Many Americans think the nation’s schools are not preparing young people to thrive in the 21st century, according to national polls. But part of the remedy—teaching the arts—has been shunted aside at many schools, said panelists at an arts education symposium Nov. 1 in Washington, D.C.
“We need to return art to schools,” not just to foster a few talented artists, but to create people who think like artists, feeling free to experiment and learn from mistakes, for example, and who work like artists, with focus and diligence, said Boston educator Stephanie Perrin.
“The arts in school have been declining for decades,” said Perrin, who has been head of Walnut Hill School, the oldest secondary school for the arts in the nation, for the past 25 years. And while the education legislation called “No Child Left Behind” supports study of the arts as a strategy for success, she said, its focus on testing chiefly math and literacy has unintentionally driven many educators to cut arts programs.
But workplaces of today and in the future need people who can do more than read instructions and manipulate numbers, Perrin said; today’s children will need to imagine and innovate, “abilities necessary in a global economy driven by creative problem-solving, flexible thinking and entrepreneurship.”
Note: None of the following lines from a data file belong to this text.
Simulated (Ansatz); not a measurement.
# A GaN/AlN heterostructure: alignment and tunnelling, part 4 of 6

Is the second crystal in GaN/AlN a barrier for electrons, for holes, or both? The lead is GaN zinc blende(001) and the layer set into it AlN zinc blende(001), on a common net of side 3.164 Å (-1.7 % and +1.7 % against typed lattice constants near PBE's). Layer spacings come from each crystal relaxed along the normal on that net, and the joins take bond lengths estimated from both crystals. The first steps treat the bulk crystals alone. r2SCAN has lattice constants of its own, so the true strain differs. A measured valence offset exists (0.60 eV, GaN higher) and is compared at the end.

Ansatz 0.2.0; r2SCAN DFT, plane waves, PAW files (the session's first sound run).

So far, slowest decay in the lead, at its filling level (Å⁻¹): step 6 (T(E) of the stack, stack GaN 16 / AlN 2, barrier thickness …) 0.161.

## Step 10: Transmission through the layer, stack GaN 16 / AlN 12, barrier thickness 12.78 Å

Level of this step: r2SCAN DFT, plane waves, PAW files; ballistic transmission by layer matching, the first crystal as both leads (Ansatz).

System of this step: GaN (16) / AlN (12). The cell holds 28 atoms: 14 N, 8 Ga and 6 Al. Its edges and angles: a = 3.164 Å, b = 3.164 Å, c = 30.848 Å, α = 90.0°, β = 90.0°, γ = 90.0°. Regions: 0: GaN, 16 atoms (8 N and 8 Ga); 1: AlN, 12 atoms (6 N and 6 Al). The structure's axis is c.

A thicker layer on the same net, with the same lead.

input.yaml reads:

Part of the reason arts is undervalued is the perception of “art” as a frill, something you might do if you could afford it after the important things are done, said Richard Deasy, director of the Arts Education Partnership, a coalition promoting arts education. But when pollsters ask people what is most important for schools to do for their children, Deasy said, responses include teaching them not only to read and cipher, but also how to use their imaginations, to innovate and create, to give them a sense of self-capacity and vision. People don’t use the word “art” when they answer such questions, but these capacities are best taught through the arts, he said.
Say a woman’s daughter is learning to play the piano, Deasy said: “She’s learning to be persistent by practicing, she’s learning to be resilient, and she is learning to focus closely and to pay attention. What parent doesn’t want that?”
One thing arts educators cannot yet do is say beyond a doubt that arts education will improve math and literacy scores, said Ellen Winner, a professor at Boston College who does research on arts education through Harvard’s Graduate School of Education. But one does not expect such subjects as history or physical education to do that, either, she argued; experience in the arts brings its own rewards, including another way to look at the world that complements the scientific method of other classes.
“Our studies found that arts education teaches such skills as visual-spatial abilities, reflection, self-criticism, and the willingness to experiment and learn from mistakes,” Winner said. “All are important to numerous careers, but are widely ignored by today’s standardized tests.”
Other countries are not ignoring them, Deasy said. Even China, once considered the home of rote-learning, is working to add arts and creative thinking to the curriculum. Many countries never dropped it. The United States is in danger of falling behind the fast-changing worldwide economic and scientific marketplace if it continues to define student success solely by scores on literacy and math, Deasy said.
Today's typical curriculum is especially unhelpful for students who do not learn best by rote or are hard to reach because of language, behavior or other issues, said Lourdes Santiago, principal of Sumner Elementary School in a diverse and growing area of Boston. Adding arts experiences can open windows into such children, helping teachers find ways to best teach them.
“The arts allow you to look at children in different ways,” Santiago said. “I will learn something about each child that will help me understand—and maximize their learning.” Many of Santiago’s pupils come with little or no English, and as they learn it teachers must find other ways to help them learn the content of their other classes.
The arts also offer one of the few viable outlets for the energies of adolescence, said panelist Steve Seidel, the director of the Arts in Education program at Harvard. In the 1970s, when he taught high school theater, many of the students he worked with were directed there as part of a juvenile justice rehabilitation program.
“Theater at that time was seen as a viable alternative to crime,” he said, and Massachusetts’ juvenile justice department paid for part of his theater program. “Far too many of my type of students today might well be headed for jail” because state systems do not run such programs anymore.
In addition, many lasting innovations come from adolescents and young adults, Seidel said, citing jazz, blues, rap and hip-hop as styles of music that also have influenced fashion and visual arts and society at large.
“Arts display some of the most positive, profound and lasting accomplishments” of adolescents in a society, he said. “They offer a profound opportunity for young people to contribute. But you don’t take that opportunity if you don’t know about it from a young age.”
Sen. Edward Kennedy (D-Mass.), the closing speaker at the session, echoed Seidel, saying that the current “harsher, more aggressive world” may well be due to the fact that “we’re not giving people opportunities for a gentler world.”
“As the world is exploding into different forces and factors, harshness and brutality, a force that can bring us together in a different way is love of music” and the other arts, he said.
“I know we will better equip the next generation of Americans to find their own voice, express their passions and dreams for themselves and our country, to lead by extraordinary example and to inspire the best in all whom they meet.”